Veteran batsmen are among a dying breed of experienced ex-international leaders on the county circuit; but can Ian Bell and Jonathan Trott follow suit?
To witness Somerset’s Marcus Trescothick pull apart a Test-quality Pakistani attack on the way to his 61st first-class hundred this week brought a certain warmth to the heart.
For men like Trescothick, who will turn 41 years old this Christmas, don’t litter the outfields of county cricket like they once did. In fact for sheer age, longevity and leadership qualities perhaps only Durham’s own elder statesman Paul Collingwood, five months Trescothick’s junior, can rival the inspiration offered by the man known as Tresco.
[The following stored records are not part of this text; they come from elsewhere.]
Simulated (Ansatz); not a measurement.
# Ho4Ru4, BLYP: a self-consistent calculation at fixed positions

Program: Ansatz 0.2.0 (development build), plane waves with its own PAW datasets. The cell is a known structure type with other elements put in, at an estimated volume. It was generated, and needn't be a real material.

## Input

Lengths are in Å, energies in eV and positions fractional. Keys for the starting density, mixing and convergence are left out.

There’s something much underappreciated about the old county pro. If English cricket is to continue its upward curve on the international scene then the influence of such men must not be simply brushed aside. Without their vacuum of knowledge the county game could suffer immeasurably.
With restrictions on the number of Kolpak players allowed and tidy financial incentives being offered to Counties who blood English-qualified youngsters into their systems, the number of former international stalwarts in county cricket is slowly dwindling.
In decades gone by many former England cricketers would have jumped at the chance to finish their careers with their respective home counties, but the landscape is vastly changing. The cricket world is now filled with endless T20 league opportunities, well-paid media openings and attractive coaching roles that tussle for both time and attraction.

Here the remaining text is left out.